Contractor loan schemes – they’re just too good to be true
Contractor loan schemes are dodgy. They are classed as tax avoidance. Should you get involved with one, then you are likely to find yourself firmly in the HMRC spotlight, and face hefty fines.
“Retain as much as 90% of your income”, the loan providers said. If you’re the cynical type, then alarms would have started ringing, and the world-weary words of your elders – “nothing is free in this world” – would have come flooding back.
Unfortunately, many who like to see the good in people got stung. Up to 100,000 unexpected HRMC tax bills have landed on the doormats of contractors across the UK who signed up for contractor loan schemes. 40% of contractors who got involved have faced bankruptcy as a result.

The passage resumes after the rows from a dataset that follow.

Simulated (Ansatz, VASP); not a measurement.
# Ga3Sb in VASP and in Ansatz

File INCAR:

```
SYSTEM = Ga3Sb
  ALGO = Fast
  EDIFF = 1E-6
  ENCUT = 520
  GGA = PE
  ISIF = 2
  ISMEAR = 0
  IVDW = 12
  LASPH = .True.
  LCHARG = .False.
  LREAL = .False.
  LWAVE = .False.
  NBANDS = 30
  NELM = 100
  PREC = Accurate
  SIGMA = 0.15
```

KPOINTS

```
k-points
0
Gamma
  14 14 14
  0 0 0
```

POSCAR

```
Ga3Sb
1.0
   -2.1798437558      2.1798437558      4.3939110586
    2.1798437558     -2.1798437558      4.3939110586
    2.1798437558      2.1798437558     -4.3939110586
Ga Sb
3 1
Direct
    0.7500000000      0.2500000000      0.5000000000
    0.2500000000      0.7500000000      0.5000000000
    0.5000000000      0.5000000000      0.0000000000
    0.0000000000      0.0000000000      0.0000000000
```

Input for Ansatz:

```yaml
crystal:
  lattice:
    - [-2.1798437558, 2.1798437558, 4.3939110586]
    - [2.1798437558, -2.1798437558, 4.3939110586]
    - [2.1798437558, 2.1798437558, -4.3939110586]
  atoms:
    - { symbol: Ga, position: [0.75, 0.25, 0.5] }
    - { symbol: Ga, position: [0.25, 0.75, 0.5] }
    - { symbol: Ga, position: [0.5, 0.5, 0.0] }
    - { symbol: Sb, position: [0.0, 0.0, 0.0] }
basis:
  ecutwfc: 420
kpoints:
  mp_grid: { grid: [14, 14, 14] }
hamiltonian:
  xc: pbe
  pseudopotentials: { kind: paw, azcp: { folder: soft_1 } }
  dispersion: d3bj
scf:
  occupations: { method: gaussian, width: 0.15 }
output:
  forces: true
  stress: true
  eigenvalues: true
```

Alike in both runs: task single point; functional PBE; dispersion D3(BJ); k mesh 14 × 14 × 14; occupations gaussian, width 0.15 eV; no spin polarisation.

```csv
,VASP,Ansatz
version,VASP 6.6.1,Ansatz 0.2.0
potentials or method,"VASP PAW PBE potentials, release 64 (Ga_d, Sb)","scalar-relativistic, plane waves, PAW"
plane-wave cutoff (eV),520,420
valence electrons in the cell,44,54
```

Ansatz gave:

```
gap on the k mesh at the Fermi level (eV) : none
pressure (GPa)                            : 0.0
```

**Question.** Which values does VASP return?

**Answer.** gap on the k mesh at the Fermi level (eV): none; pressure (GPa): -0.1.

What is a contractor loan scheme?
- Providers advertise contractor loans schemes (sometimes disguised remuneration schemes) as a way in which contractors will pay less tax, and in turn, increase their take-home pay. The scheme pays contractors a small amount of their salary as a PAYE income, and the rest is paid in the form of a loan, which is claimed not be subject to tax or National Insurance contributions.
- This payment (or ‘loan’) will not be directly paid by the company you’re providing work for but diverted through a chain of companies, trusts or partnerships.
- Tax and National Insurance savings allegedly arise because it’s categorised as a loan, and not part of the contractor’s income. In reality, the loan isn’t paid back, so it’s no different to normal income, and it is taxable.
How to spot a loan scheme
- If you’re any type of professional who works as a contractor, you could be offered a loans scheme and told that you could keep up to 90% of your income.
- The provider may be claiming to be HMRC approved, which is false. HMRC will never pass a contractor provider loan.
- You may be told that you don’t have to declare the scheme, which is also false.
- The schemes are often registered off-shore.
What could happen if you use a contractor loan scheme?
- Even if you unknowingly enter a contractor loan scheme, the fines can be severe. You may have to pay the disputed tax up front, plus Inheritance Tax.
- Your mortgage and other loans are likely to be the subject of an HMRC investigation. If the income on your tax return is lower than the income on your mortgage application, HMRC may charge you penalties and interest, as well as the additional tax you should have paid.
- Your reputation could be damaged. A recruitment agency that allowed contractors to be paid through a contractor loan scheme received national newspaper coverage – for all the wrong reasons.
What should you do if you already have a contractor loan scheme?
Contractor loans schemes must be declared to HM Revenue and Customs (HMRC).
HMRC strongly advises to withdraw from the scheme and settle your tax payments. You’ll avoid the costs of investigation and litigation, and minimise interest and penalty charges on the tax which wasn’t paid.
If you think you might be in a contractor loans scheme and want to settle your affairs, contact HMRC’s contractor loans helpline.
Telephone: 03000 534 226
It’s essential that you act first, rather than waiting for HMRC to contact you or hoping that your contractor loan scheme will go unnoticed.